Amazon Macie automates cloud data protection with machine learning

Amazon Macie automates cloud data protection with machine learning

Amazon offers a number of excellent tools to help enterprises keep their data and applications safe in the cloud. Last year, Amazon unveiled Amazon Inspector, its host-based application vulnerability assessment tool to monitor what is installed and configured on each virtual Instance. This year, it’s Amazon Macie, a security service designed to automatically discover and protect sensitive data stored in AWS.

As organizations move more of their data to Amazon’s various cloud offerings, security teams have the unenviable task of continuously tracking the data to identify, classify and protect sensitive pieces of information such as personally identifiable information (PII), personal health information (PHI), regulatory documents, API keys, secret key material and intellectual property.

Amazon Macie automates what has traditionally been a labor-intensive task by using machine learning to understand where sensitive information is stored and how it is accessed. Macie dynamically analyzes all attempts to access data and flags anomalies, such as large amounts of data being downloaded, uncommon login patterns, or data showing up in an unexpected location. Macie can alert when someone accidentally makes sensitive data externally accessible or stored credentials insecurely.

“Amazon Macie is a service powered by machine learning that can automatically discover and classify your data stored in Amazon S3. But Macie doesn’t stop there, once your data has been classified by Macie, it assigns each data item a business value, and then continuously monitors the data in order to detect any suspicious activity based upon access patterns,” Tara Walker, AWS tech evangelist, wrote on the Amazon Web Services blog.

Currently only available for S3 customers, Macie support for other AWS data stores will come later in the year.

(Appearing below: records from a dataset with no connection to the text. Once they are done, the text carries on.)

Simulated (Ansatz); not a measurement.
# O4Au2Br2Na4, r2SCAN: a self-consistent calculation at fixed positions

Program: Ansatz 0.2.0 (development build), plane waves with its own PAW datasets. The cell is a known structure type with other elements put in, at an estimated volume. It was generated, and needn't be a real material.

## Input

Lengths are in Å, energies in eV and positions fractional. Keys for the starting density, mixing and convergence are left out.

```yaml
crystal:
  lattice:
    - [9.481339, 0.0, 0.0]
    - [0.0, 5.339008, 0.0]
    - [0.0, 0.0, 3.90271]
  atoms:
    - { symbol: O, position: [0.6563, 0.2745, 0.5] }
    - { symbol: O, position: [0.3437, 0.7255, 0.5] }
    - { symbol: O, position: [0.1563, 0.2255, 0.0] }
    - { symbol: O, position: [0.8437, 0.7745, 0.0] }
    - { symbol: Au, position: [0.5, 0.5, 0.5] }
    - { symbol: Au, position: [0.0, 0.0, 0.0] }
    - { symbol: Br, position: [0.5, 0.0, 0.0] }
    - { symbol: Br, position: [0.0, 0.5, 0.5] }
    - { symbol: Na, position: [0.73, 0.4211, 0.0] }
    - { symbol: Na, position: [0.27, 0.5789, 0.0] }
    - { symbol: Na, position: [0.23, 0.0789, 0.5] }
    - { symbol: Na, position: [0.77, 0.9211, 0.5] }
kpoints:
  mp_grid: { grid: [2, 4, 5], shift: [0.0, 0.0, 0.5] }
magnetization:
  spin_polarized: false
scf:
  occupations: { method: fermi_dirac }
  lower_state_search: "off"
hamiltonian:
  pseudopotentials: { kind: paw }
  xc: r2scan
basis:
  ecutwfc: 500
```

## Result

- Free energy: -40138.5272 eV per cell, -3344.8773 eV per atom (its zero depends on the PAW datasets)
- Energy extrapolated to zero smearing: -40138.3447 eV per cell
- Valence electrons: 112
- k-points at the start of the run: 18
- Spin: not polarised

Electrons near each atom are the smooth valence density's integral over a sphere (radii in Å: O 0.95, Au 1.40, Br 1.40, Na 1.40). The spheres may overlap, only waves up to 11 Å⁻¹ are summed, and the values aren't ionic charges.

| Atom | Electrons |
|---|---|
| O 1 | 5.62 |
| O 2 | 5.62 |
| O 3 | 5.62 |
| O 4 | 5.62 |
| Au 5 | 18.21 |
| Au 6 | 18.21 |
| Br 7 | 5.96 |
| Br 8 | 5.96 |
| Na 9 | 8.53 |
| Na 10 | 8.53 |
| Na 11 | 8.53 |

Amazon Macie applies predictive analytics algorithms on authentication data such as location, times of access and historical patterns to develop a baseline for how each piece of data is used. To use Macie, administrators have to enable appropriate IAM (identity and access management) roles created for the service. Amazon has created sample templates for cloud formation to set up the necessary IAM roles and policies.

Instead of continuously scanning S3 buckets to find new data which needs to be classified, Macie uses event data from AWS CloudTrail to check for all PUT requests into S3 buckets. This way data is classified automatically as they are added into the buckets. Macie uses the file metadata, file contents and what it has learned about similar files in the past to properly classify the data. It doesn't rely on patterns to just recognize known data, such as PII, but can also look at things like source code.